Contract Signings See Little Change In July

When a buyer’s offer is accepted and a contract to buy is signed, that home’s sale is considered pending until it closes weeks later. Because most pending sales end in final sales, contract signings are considered a good indicator of future sales numbers. That’s one of the reasons the National Association of Realtors tracks them each month. In July, the NAR’s Pending Home Sales Index found signings relatively flat, with pending sales down 0.4 percent from the month before and 0.7 percent lower than last year at the same time. Lawrence Yun, NAR’s chief economist, says buyers are hesitant but interested. “Rising mortgage applications for home purchase are an early indicator of more serious buyers in the marketplace, though many have not yet committed to a pending contract,” Yun said. “The Federal Reserve signaling that they may enact a lower interest rate policy should steadily enlarge the pool of eligible home buyers in the upcoming months.” Regionally, contract signings were flat in the Northeast and South. The Midwest saw a 4 percent decline and the West was up 3.7 percent month-over-month. (source)
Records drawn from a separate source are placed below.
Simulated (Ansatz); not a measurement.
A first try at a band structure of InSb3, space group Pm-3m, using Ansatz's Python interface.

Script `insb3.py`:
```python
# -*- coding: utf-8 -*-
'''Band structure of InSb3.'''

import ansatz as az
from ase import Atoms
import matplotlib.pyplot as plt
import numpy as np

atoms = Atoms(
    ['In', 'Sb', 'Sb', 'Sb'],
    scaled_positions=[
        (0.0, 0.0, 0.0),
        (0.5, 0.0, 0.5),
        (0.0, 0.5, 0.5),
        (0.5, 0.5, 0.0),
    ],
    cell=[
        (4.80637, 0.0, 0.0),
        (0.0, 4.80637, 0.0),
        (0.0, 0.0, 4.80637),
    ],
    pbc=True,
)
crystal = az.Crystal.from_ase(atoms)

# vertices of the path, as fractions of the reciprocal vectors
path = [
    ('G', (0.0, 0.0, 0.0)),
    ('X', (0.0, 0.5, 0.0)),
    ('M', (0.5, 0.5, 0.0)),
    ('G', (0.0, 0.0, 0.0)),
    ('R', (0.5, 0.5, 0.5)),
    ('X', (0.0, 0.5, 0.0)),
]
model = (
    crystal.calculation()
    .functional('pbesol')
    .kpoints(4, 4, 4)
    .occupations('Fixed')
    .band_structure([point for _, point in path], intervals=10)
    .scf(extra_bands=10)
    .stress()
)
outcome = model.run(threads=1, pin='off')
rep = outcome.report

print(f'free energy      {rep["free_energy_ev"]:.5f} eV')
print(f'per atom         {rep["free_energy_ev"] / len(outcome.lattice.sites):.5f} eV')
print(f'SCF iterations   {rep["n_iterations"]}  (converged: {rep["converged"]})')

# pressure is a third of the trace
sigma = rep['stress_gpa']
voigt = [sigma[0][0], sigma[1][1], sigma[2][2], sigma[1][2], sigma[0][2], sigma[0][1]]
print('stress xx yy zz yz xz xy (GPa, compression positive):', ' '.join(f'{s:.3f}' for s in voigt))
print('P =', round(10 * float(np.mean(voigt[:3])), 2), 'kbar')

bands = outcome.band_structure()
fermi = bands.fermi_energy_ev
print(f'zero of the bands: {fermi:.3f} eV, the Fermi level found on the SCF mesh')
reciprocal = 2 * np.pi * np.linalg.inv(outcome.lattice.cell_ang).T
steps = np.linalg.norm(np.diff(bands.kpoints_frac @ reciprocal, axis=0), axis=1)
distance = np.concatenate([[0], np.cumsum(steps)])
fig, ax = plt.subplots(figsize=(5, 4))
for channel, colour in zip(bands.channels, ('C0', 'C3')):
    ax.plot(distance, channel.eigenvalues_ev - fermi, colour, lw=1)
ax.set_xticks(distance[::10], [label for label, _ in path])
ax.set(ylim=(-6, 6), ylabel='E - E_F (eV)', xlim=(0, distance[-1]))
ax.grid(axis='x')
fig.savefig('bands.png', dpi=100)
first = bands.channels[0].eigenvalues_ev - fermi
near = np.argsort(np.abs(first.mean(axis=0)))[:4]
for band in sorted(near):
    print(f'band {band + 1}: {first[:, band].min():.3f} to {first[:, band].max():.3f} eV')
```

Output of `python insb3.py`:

Buyers Push Mortgage Purchase Demand Higher

According to the Mortgage Bankers Association’s Weekly Applications survey, average mortgage rates inched higher last week from one week earlier. Rates were up for most loan categories, including 30-year fixed-rate loans with both conforming and jumbo balances and 15-year-fixed-rate loans. The increase caused a decline in refinance application demand but failed to dissuade home buyers, who pushed purchase demand 2 percent higher than the week before. Joel Kan, MBA’s vice president and deputy chief economist, says it was the strongest week in a over a month. “Purchase applications had their strongest week in over a month, up 2 percent, and the average loan size increased to its highest level in two months at $433,400,” Kan said. “Prospective buyers appear to be less sensitive to rates at these levels and are more active, bolstered by more inventory and cooling home-price growth in many parts of the country.” Demand for loans to buy homes is now 25 percent higher than last year at the same time. The MBA’s weekly survey has been conducted since 1990 and covers 75 percent of all retail residential mortgage applications. (source)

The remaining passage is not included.